Invesco S&p500 Eq Wgt Etf — Income Statement, Cash Flows & Balance Sheet
Is Invesco profitable?
A massive intangible asset write-down pushed Invesco to a reported loss in 2025, but the underlying fee business actually grew.
| Item | 2024 | 2025 | Change |
|---|---|---|---|
| Total operating revenues | $6,067.0M | $6,377.1M | +5.1% |
| Amortization & impairment of intangibles | $44.8M | $1,832.4M | +$1,787.6M |
| Operating income/(loss) | $832.1M | ($695.7M) | —$1,527.8M |
| Net income/(loss) attributable to Invesco | $538.0M | ($726.3M) | —$1,264.3M |
Revenue grew at a healthy clip, but Invesco recorded a $1.79 billion impairment charge (a non-cash write-down of the stated value of acquired U.S. mutual fund management contracts, reflecting projected fee declines and a higher discount rate). Strip that out and the business was operationally sound; include it and 2025 looks like a bad year on paper.

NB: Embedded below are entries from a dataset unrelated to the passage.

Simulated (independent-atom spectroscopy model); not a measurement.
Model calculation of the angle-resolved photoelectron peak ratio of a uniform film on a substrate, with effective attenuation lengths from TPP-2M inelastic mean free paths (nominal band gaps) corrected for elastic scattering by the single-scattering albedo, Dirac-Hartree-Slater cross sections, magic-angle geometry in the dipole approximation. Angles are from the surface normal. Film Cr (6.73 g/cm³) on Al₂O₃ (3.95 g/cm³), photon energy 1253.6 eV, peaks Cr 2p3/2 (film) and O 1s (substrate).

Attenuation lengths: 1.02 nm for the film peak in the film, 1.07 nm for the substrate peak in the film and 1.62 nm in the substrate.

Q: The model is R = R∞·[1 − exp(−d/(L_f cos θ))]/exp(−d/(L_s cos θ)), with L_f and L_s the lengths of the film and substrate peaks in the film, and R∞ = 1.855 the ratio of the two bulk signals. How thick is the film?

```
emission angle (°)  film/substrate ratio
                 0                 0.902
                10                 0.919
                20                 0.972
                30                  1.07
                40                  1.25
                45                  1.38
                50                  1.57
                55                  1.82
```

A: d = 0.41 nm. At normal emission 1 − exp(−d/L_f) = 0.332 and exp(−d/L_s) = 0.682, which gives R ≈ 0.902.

The impairment signals structural headwinds in Invesco's U.S. retail mutual fund business.
| Item | Detail |
|---|---|
| Indefinite-lived intangibles (U.S. retail mutual funds), carrying value | $2,776.8M |
| Impairment charge taken | $1,794.9M |
| Key assumptions: revenue forecast decline | 3%–9% over forecast period |
| Discount rate used | 13.0% |
Invesco's auditors flagged this as the single "critical audit matter" for 2025. The write-down reflects management's expectation that fees from legacy U.S. mutual funds will continue to shrink — a well-known industry trend as assets migrate to lower-cost ETFs and passive products.
Does Invesco generate cash?
Invesco generated strong operating cash flow, well ahead of what the GAAP loss implies.
| Item | 2024 | 2025 | Change |
|---|---|---|---|
| Net cash from operating activities | $1,190.0M | $1,525.3M | +$335.3M |
| Capital expenditures (property, equipment & software) | ($69.1M) | ($84.3M) | ($15.2M) |
| Implied free cash flow (GAAP operating CF less capex) | $1,120.9M | $1,441.0M | +$320.1M |
The impairment charge is non-cash, so actual dollars flowing in from client fees were robust and improving. Free cash flow (operating cash minus capital spending) climbed meaningfully year over year.
A large one-time use of cash — repurchasing preferred shares — dominated the 2025 financing picture.
| Item | 2025 |
|---|---|
| Repurchase of preferred shares | ($1,740.0M) |
| Common dividends paid | ($377.3M) |
| Preferred dividends paid | ($204.6M) |
| Common share buybacks | ($123.6M) |
Invesco paid $1.74 billion to buy back 1.5 million preferred shares held by MassMutual at a premium. This was a deliberate capital structure move, funded partly by new borrowings, and is unlikely to repeat at this scale.
How strong is Invesco's balance sheet?
Debt roughly doubled in 2025, though much of it funded the preferred share repurchase and remains manageable relative to cash flow.
| Item | 2024 | 2025 | Change |
|---|---|---|---|
| Corporate debt (excl. CIP) | $890.6M | $1,825.1M | +$934.5M |
| Cash & equivalents (excl. CIP) | $986.5M | $1,037.5M | +$51.0M |
| Net corporate debt (debt minus cash) | ~$95.9M | ~$787.6M | +~$691.7M |
Invesco added a $500M term loan and drew on its revolving credit facility to help fund the preferred buyback. The company confirmed it remains in compliance with all debt covenants, and operating cash flow comfortably covers interest obligations.
Goodwill and intangibles still make up a very large portion of Invesco's asset base — a reminder of how acquisition-heavy its history has been.
| Item | 2024 | 2025 | Change |
|---|---|---|---|
| Goodwill | $8,318.1M | $8,477.1M | +$159.0M |
| Intangible assets, net | $5,749.3M | $3,927.3M | ($1,822.0M) |
| Combined as % of total assets | ~52% | ~45% | — |
Even after the large write-down, intangibles and goodwill together represent nearly half of total assets. These are not hard assets that could easily be liquidated — they reflect the value assigned to acquired client relationships. Investors should keep in mind that further impairments are possible if industry trends worsen.